Daniel,

On Fri, 8 Mar 2019, Daniel Lezcano wrote:

> The previous variance was discarding values from the timings when they
> were considered as anomalies as stated by the normal law statistical
> model.
> 
> However in the interrupt life, we can have multiple anomalies due to
> the nature of the device generating the interrupts, and most of the
> time we can observe a repeating pattern, that is particulary true for
> network, console, MMC or SSD devices.
> 
> With the variance approach, we miss the patterns and we can only deal with the
> interrupt coming in regular intervals.
> 
> After a long investigation, this patch provides the array suffixes
> derived algorithm where we can detect regular and repeating patterns
> interrupt events.

'This patch', 'we' .... Documentation/process/submitting-patches.rst :)

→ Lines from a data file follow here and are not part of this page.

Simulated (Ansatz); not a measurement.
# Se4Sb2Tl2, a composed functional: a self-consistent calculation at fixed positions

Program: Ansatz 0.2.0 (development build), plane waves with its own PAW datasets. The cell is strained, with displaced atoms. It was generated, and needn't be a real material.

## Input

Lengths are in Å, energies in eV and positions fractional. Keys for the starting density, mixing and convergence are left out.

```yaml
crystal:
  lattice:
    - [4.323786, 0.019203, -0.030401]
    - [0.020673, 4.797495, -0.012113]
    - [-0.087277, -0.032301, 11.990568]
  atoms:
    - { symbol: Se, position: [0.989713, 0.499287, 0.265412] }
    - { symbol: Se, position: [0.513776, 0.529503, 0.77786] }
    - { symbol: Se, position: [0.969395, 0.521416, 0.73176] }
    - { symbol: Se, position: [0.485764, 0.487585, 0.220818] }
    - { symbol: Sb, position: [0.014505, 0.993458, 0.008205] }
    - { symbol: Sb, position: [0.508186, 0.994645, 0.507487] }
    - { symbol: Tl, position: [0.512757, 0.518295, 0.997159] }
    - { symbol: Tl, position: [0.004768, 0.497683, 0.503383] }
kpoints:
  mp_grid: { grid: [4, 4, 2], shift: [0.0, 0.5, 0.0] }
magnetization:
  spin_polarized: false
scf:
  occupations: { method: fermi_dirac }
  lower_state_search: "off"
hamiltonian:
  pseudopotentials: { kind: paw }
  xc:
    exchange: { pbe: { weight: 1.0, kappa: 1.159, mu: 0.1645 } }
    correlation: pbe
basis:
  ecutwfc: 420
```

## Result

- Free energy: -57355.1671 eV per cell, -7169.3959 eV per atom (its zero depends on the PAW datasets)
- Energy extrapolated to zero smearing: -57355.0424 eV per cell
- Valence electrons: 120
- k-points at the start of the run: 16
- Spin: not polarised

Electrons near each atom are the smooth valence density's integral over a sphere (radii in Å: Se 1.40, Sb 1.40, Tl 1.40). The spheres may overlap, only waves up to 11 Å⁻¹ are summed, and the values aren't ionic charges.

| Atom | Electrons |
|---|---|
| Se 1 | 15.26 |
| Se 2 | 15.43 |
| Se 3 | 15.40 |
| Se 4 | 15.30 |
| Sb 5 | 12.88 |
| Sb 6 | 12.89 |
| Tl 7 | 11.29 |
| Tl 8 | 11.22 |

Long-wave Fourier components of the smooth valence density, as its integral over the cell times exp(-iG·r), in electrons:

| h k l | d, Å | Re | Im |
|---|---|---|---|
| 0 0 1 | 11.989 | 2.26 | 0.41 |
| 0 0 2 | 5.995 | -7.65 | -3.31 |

> +#define EMA_ALPHA_VAL                64
> +#define EMA_ALPHA_SHIFT              7
> +
> +#define PREDICTION_PERIOD_MIN        2
> +#define PREDICTION_PERIOD_MAX        5
> +#define PREDICTION_FACTOR    4
> +#define PREDICTION_MAX               10 /* 2 ^ PREDICTION_MAX useconds */
> +#define PREDICTION_BUFFER_SIZE       16 /* slots for EMAs, hardly more than 
> 16 */
> +
> +struct irqt_stat {
> +     u64     last_ts;
> +     int     ema_time[PREDICTION_BUFFER_SIZE];
> +     int     timings[IRQ_TIMINGS_SIZE];
> +     int     circ_timings[IRQ_TIMINGS_SIZE];
> +     int     count;
> +};
> +
> +/*
> + * Exponential moving average computation
> + */
> +static int irq_timings_ema_new(s64 value, s64 ema_old)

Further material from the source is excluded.